Planned LLVM Backend Improvements
This page gathers together a list of ideas and plans for improving the LLVM backend of the compiler. Any progress made will also be noted here.
Removal of Proc Point Splitting for LLVM
The reason we needed proc-point splitting for the LLVM backend is detailed here.
Ideally, we would expose an entire Cmm function to LLVM for better optimization and machine code generation, instead of breaking the functions apart just to grab a valid label. The proc-point splitting is also a rather ugly transformation we would like to remove from the pipeline.
Must be able to allocate frames in a heap-allocated stack segment. These frames are allocated in a stack that is seperate from the FFI stack. This segment lives in the heap and stack overflow is checked-for using a limit test, unlike the guard-page limited C stack convention.
Frames must be laid out in a way that is compatible with GHC's runtime system.
To support tables-next-to-code (TNTC), we must be able to emit data describing the layout of the frame at a return-address just above the label corresponding to that address. When the GC walks the stack looking for pointers, it will expect the frame's layout information to be alongside the code. This could be changed for GHC's LLVM backend going forward by building a position-independent hash table keyed on return addresses during compilation that contains this information. At runtime the GC accesses table's information by computing the relative offset of the return address with respect to the start of the code segment in memory, and then using that offset as the key into the static hash table. Benchmarks to help understand the performance trade-off would be needed, as the original motivation for TNTC was in-part for performance.
Proposed Paths Forward
See here for now: https://github.com/kavon/stack-rfc/blob/master/CURRENT.md
There was also discussion of whether we can move to using the native stack-pointer register for the GHC stack, and swap to an FFI stack to handle such calls.

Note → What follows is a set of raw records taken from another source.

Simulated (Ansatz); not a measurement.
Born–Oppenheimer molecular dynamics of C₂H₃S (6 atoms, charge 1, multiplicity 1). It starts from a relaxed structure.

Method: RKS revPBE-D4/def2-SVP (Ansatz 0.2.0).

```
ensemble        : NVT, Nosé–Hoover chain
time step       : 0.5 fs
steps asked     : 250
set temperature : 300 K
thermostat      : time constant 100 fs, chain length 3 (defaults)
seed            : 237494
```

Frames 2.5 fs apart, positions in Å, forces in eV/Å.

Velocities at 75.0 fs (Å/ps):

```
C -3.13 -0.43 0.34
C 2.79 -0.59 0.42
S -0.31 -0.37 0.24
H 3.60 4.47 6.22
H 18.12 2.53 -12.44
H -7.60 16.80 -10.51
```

From June 23th, 2019 Meeting
Investigate the feasibility of using the native stack pointer register (#8272)
Ideally we would use call / ret instructions. This might not be possible even for native code gen. When performing an Enter to evaluate a thunk, the return address is not at the top of the stack, because the curried arguments are pushed on after the return address. The "Making a fast curry" paper discusses this in terms of fully saturated and non-saturated curried functions: https://www.microsoft.com/en-us/research/publication/make-fast-curry-pushenter-vs-evalapply/
The major concern is whether we can prevent the kernel from writing to memory beyond the stack pointer when delivering signals / interrupts. On recent Linux kernels this seems to be the default behavior, but it may not be the case on Windows, etc.
It's a bit tricky to get a direct answer about this, since the System V ABI is vague about what the kernel can do beyond the red zone, so a while back I created a tool to confirm that nothing is touched by the Linux kernel: https://github.com/kavon/redzone
Michal mentioned that there are other reasons why GHC wants to move over to use native stack pointer register, beyond performance reasons. As a first go, the native backend in GHC could use RSP but not use call/ret, and then optimize it later to use call/ret.
The benefit of using the native stack pointer is that we do not need to modify LLVM as much to, for example, add a subtarget for GHC that uses a different register.
If we do use the native stack pointer register, the implementation of this stuff turns into writing a custom progloue/epilogue, as done in Manticore
Kavon needs to test the overhead of performing stack switching vs having the Manticore stack being compatible with C calls. This would help inform the decisions made for GHC going forward.
Look into feasibility of not using TNTC for return points (i.e., basic blocks within a function) because I believe the the only information we place before basic block labels is frame layout information.
Placing this information before block labels in LLVM is quite annoying, because
the existing implementation for cps-calls uses an assembly-code mangler
.data directives before these blocks.
There doesn't appear to be any nice way to do this in LLVM, so we ought to look into having the GC lookup this frame layout information in a hash table.
We may not be able to totally do away TNTC because SRT information is mixed with the table information for CAF liveness (thunks), which doesn't have to do with the frame.
Because CAFs are associated with function labels only, it should be possible to keep TNTC for CAFs in LLVM, since it's easy to add that information just before a function label, but for basic blocks I believe only frame layout information is added there, and should go into a hash table.
Issues with the existing cps-call implementation from 2017:
The intrinsic is not compatible with the way GHC produces safe FFI calls, i.e., FFI calls during which the garbage collector may run, and thus the call must setup the GHC stack to be read by the GC properly. The main reason for difficulty here is that GHC expands safe FFI calls from STG to Cmm is a very unusual manner: the is continuation captured and passed to the runtime system, and then the actual callee, using multiple unsafe FFI calls.
Thus, to fix this we need to change the way GHC's codeGen lowers safe FFI calls, and then modify / add some utilities to the GHC runtime system such that the lowering can be formulated using the cps-call intrinsic in LLVM.
There are a number of ugly work-arounds in the LLVM implementation that need to be dealt with, as they are a sign of larger issues with the implementation. The overall way to fix this is to expand the intrinsic late in the llc pipeline, as is done for LLVM's Statepoint intrinsic. See the Bugs section of this document for examples of the problems: https://github.com/kavon/stack-rfc/blob/master/CURRENT.md
Here is a validate run that should still be representitive of the existing implementation. Note that some of the failures are pre-existing in the version of GHC (8.5) the code is based on.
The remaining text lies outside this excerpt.